NASA and Xwing to develop autonomous flight processes
Xwing have been awarded a contract by NASA to develop safety procedures for autonomous aviation design and operations.
Led by NASA’s System-Wide Safety Project (SWS), the three year contract firstly aims to identify risks and evaluate safety arguments related to runway detection and identification for vision-based landing. Secondly, to evaluate aircraft localisation assurance processes and enhance Global Positioning Systems (GPS).
Xwing will share flight and ground operations data from their operations, representative algorithms, and expertise on the design of the systems. As well as using this information, NASA will also provide information and tools for the evaluation of algorithms and operational data, safety analysis and assessment, safety management systems, and risk analysis and prognostics.
Misty Davies, NASA System-Wide Safety (SWS) project manager said: “NASA focuses its research and technology transfers to have real impact, and this will help NASA understand the real-world challenges that industry is facing. Emerging aviation relies heavily on advanced automation to ensure safety, and Xwing is working to bring novel, safe aviation opportunities to the American public.”

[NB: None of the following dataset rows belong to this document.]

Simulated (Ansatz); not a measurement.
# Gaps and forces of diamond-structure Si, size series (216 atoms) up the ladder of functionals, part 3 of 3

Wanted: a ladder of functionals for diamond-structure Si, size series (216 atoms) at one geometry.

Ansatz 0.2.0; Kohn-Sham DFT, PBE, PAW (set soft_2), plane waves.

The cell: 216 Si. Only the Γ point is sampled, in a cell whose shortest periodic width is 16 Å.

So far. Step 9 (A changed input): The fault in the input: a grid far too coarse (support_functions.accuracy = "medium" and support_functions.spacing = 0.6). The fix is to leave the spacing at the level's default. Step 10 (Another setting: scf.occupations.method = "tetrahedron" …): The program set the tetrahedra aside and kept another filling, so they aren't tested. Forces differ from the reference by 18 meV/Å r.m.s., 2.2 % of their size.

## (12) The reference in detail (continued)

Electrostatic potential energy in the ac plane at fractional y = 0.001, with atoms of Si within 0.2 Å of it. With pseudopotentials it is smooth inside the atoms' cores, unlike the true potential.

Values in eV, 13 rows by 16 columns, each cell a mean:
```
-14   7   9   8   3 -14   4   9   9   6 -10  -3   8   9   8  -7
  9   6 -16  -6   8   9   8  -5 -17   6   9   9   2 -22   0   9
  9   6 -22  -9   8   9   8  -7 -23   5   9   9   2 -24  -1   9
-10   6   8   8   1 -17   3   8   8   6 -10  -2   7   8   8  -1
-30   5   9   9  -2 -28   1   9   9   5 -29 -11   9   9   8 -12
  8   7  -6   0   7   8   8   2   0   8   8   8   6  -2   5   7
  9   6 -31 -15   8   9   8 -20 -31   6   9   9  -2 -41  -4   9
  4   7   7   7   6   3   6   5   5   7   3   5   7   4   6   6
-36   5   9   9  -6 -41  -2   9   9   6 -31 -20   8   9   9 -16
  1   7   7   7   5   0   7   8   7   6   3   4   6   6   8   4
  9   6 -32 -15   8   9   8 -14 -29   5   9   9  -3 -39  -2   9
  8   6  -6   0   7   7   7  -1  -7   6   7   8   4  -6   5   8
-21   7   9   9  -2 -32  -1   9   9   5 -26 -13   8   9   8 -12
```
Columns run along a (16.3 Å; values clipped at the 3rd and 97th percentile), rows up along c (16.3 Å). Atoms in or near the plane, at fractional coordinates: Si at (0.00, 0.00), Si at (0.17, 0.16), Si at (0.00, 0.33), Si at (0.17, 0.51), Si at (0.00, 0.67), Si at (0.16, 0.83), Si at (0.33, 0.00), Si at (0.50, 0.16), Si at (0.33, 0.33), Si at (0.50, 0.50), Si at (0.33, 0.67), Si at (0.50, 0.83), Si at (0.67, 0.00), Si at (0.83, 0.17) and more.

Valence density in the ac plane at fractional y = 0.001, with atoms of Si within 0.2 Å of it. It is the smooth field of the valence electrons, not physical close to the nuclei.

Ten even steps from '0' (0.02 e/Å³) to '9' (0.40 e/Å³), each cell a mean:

In early 2021, Xwing demonstrated the first fully-automated gate-to-gate operation of a retrofitted Cessna Caravan. Today, Xwing is also a Part 135 air carrier with unmodified aircraft. A recent fleet expansion means it now operates over 400 weekly flights of cargo operations for UPS.
Jesse Kallman, vice president of Commercialisation & Strategy at Xwing said: “Our team is excited to support this critical work at NASA to ensure autonomous systems are safely able to operate in the NAS. Both the data we provide to NASA and data we receive will enable us each to advance our capabilities and build a more robust safety case for the technology.”